Jim: Yeah, I’ve heard that. Yeah, so it’s industry-specific, and it’s based on jurisdiction as well.

Bert: I think so. Yeah, and just kind of a philosophical viewpoint as management. You know, you’ve got different options and where you want to assess your risk. Where do you think it’s valuable? And in other parts, you know that that leads to the big kind of marijuana debate. Do include that as part of a drug testing protocol, or do you do withhold that? A lot of it is kind of philosophical.

Jim: So it sounds like you have options, but as far as I know, one of the golden rules of HR is what you do for one, you do for all, right? That’s sort of the the guide post, right? So it’s sort of like, let’s set the framework and then just make sure that those same rules are applicable to everybody. Is that fair?
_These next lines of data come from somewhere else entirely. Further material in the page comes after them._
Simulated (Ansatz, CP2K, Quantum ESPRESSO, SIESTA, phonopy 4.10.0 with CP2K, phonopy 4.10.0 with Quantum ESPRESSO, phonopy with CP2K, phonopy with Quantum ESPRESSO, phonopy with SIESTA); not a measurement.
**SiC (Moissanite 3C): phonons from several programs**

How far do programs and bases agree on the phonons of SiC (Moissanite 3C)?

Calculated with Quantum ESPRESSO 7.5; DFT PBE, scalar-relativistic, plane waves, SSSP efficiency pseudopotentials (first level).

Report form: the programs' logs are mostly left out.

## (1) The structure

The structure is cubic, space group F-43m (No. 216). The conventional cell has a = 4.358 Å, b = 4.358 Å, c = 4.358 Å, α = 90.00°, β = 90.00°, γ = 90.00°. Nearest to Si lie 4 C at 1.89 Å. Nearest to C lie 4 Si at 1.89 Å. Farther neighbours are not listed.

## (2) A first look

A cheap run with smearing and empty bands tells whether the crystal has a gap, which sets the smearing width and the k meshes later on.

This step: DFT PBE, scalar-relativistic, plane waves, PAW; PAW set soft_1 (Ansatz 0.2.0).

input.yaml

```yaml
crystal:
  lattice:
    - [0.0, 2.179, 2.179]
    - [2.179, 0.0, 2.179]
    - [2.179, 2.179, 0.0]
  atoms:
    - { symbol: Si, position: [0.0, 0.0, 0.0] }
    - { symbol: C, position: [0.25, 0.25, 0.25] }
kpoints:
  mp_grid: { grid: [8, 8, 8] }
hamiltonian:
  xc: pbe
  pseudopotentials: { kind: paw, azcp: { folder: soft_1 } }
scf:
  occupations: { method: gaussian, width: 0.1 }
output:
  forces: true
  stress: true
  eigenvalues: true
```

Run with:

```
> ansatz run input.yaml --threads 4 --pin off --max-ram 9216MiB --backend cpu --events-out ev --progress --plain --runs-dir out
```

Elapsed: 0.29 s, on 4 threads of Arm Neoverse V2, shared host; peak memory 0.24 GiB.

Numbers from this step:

Bert: Yeah, as long as you’ve got a legitimate business, so the one part that you would want to maybe segregate is when it comes to the safety sense of the position. So, for instance, if you have clerical staff, like, you know, we’re not going to have them do it drug test at the same time. I don’t think you want your, you know, CFO or controller high or drunk when they’re performing their job. They’re still a lot of reasons that maybe we don’t want to post-accident drug tests, or it’s less important than a forklift operator.

Jim: Makes sense.

Bert: So that is one area that you could probably compartmentalize, but otherwise, within those areas, absolutely what’s good for one is good for all.